Yeah, this on my list of things to do in my copious free time - make a “widget” version of the language so you can graduate to trying out the language on a “real” machine that will run it. It’ll come some day.
In the meantime, the artwork…is unfortunately made in a cockamamie format that I use to do graphics. At some point we should put into a google drawing format or something so it’s more universally accessible.
But…can’t you just take a screenshot of it from a document and paste that into an exam?
Hi there, @murzagaly-- it looks like @bhatnagars posted a response to @mmemmo’s question the first time around, but just to clarify:
answer keys are only available to teachers with validated accounts. this is to prevent students from accessing answer keys. if you are logged in with a validated account, you will see a blue ‘for teachers only’ box at the bottom of the linked page, containing links to the answer keys:
The blue For Teachers Only, never shows up on any of the pages I am on and I am logged into my account. I have filled out the above form as well. Please let me know asap how to access the KEY. The links on the side of the lessons, all go to the same place - the instructions; never the KEY. This is so frustrating!
Hi,
My students are getting confused between SHIFT and MOVE commands used in the Human Machine Language. Does anyone have a suggestion or a video that I can use to clarify this misconception.
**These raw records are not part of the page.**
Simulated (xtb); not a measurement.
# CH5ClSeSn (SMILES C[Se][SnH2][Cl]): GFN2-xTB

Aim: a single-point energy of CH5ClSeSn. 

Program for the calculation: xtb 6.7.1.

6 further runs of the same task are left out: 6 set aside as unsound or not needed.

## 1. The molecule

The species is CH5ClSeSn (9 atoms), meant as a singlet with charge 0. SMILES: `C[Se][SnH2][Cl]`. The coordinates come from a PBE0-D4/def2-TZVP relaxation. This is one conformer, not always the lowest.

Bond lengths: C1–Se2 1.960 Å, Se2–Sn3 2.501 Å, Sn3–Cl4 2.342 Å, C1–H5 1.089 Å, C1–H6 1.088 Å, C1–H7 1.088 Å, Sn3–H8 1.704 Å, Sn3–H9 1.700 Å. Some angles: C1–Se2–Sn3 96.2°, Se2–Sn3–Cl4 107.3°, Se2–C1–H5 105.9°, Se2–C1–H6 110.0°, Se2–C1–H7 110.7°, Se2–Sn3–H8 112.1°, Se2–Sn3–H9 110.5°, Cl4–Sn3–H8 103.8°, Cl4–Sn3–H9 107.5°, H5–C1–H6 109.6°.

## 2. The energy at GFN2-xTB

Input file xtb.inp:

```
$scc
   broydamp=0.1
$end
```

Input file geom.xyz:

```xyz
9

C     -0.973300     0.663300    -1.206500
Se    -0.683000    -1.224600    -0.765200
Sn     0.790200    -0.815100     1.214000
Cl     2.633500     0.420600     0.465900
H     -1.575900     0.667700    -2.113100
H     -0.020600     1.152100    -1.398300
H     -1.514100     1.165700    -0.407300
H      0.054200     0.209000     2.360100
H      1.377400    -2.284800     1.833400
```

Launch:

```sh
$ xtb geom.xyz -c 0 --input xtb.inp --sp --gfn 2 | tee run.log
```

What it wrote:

Using them in context seems to reduce the possible ways they can be interpreted…
SHIFT is always followed by a direction, L or R. (ex: SHIFT RH to the L)
MOVE is always followed by a position. (ex: MOVE RH to position 3)
Transitioning from the hand-written instructions to the Human Machine Language implementation of the same find-minimum-card algorithm is turning out to be quite a challenge. The HML requires, what seems to me to be, a completely different mind set; the need to translate Move, Shift, Compare to awkward branching requires all lines of code to be present (i.e. it is hard to just throw some commands out there and give it a try to see how well it works).
One out of four students has come up with a solution in HML, and that one student has had prior programming experience (I translate that into this situation as possibly having a bit more fortitude to endure the challenge). That solution was pretty bizarre in itself.
Is there a teaching design methodology that has proven helpful with transitioning the students to the constraints of the HML (beyond the examples afforded in the activity)?
My own design process of this activity started with an IF-Then-Else flowchart, then after three iterations of translation towards HML I finally got to a 7-line HML solution. It was great to be able to use the simulator https://perryma.tk/HML/?swap !
I agree that HML requires a very different mindset from hand-written instructions (basically computer code vs “plan English”).
I think the curriculum does help the transition by first having students learn to read/trace HML before they write, but I also agree that it’s bit jarring/challenging having the first “writing” practice being a relatively difficult algorithm (not many of my students got it either).
If I was willing to dedicate more time to it, I would try giving my students smaller/easier challenges so they get more practice writing with the commands - maybe stuff like “write an algorithm that makes the right hand stop at card value 8” (can even tier that, so assume the card is present, then write code that accounts for the card possibly not being present, or if the card is present at position 0).
The simulator is indeed awesome, but I use it with caution because without the simulator, students are forced to read/trace their own code. With the simulator, some students turn it into a game of wild guessing since it requires no work on their part to “check” their code (although I guess I could say that about any other time students are writing code on the computer…).
I would be happy to work on that and post it here; it reflects a standard structured design approach to the problem. But I am not quite sure it will help the teachers much in their effort as it is outside the scope of the lesson’s objectives and would add quite a bit of time to the lesson to mentor the students through.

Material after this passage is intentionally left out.